In one of my recent searches for estimates and guidelines for how long drafts and novels tend to be, I found that some of the advice suggested that most rough/first drafts are significantly shorter than the finished product. Which surprised me. As I think about it more, it probably shouldn’t have, because I know how quickly I end up glossing over things when just trying to get words on the page, but there’s so many other times when I end up waxing eloquent on things that really don’t need an explanation, just to keep the words flowing.
Right now, for example, I’m working through one of the Tanner and Miranda stories, doing a pass that’s more or less a second draft (yay!). The thing is, the first draft got bogged down because I kept getting distracted and writing in scenes that murdered the pace and, while fun to write, did next to nothing for the actual story. Scenes that I will need to cut out wholesale this time through, which will probably halve the word count for this particular story.

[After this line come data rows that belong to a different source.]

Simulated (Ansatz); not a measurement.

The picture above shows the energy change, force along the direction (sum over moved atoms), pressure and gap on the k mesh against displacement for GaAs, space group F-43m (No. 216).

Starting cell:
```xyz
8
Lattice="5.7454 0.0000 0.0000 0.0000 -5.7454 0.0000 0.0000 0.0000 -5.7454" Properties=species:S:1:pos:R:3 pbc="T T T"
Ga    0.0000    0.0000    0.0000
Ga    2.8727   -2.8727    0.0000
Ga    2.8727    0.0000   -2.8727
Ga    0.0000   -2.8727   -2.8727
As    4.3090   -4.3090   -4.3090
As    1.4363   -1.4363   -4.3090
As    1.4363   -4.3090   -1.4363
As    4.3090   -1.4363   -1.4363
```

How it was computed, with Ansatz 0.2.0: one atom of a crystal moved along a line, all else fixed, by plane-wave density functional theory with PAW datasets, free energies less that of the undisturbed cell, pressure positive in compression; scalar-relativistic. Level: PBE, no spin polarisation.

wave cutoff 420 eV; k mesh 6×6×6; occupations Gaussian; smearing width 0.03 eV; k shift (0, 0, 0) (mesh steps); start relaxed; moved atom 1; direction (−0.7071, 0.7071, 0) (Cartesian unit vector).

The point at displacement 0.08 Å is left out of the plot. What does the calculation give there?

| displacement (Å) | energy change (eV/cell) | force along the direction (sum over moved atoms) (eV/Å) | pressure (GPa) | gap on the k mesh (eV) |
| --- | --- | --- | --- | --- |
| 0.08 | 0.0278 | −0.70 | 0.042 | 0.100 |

Hence my confusion. Because this is what my writing always looks like in the early stages, leading me to believe that a completed first draft (one that doesn’t end up suffering from the end of NaNo I’m-running-out-of-steam-so-I’ll-just-do-glorified-summaries thing) would probably come in at almost double the size of a more polished draft.
Clearly, the answer to my question can only be found by finishing more drafts and then actually finishing the editing. You know. For evidence.
Those of you who write, what does your drafting process look like?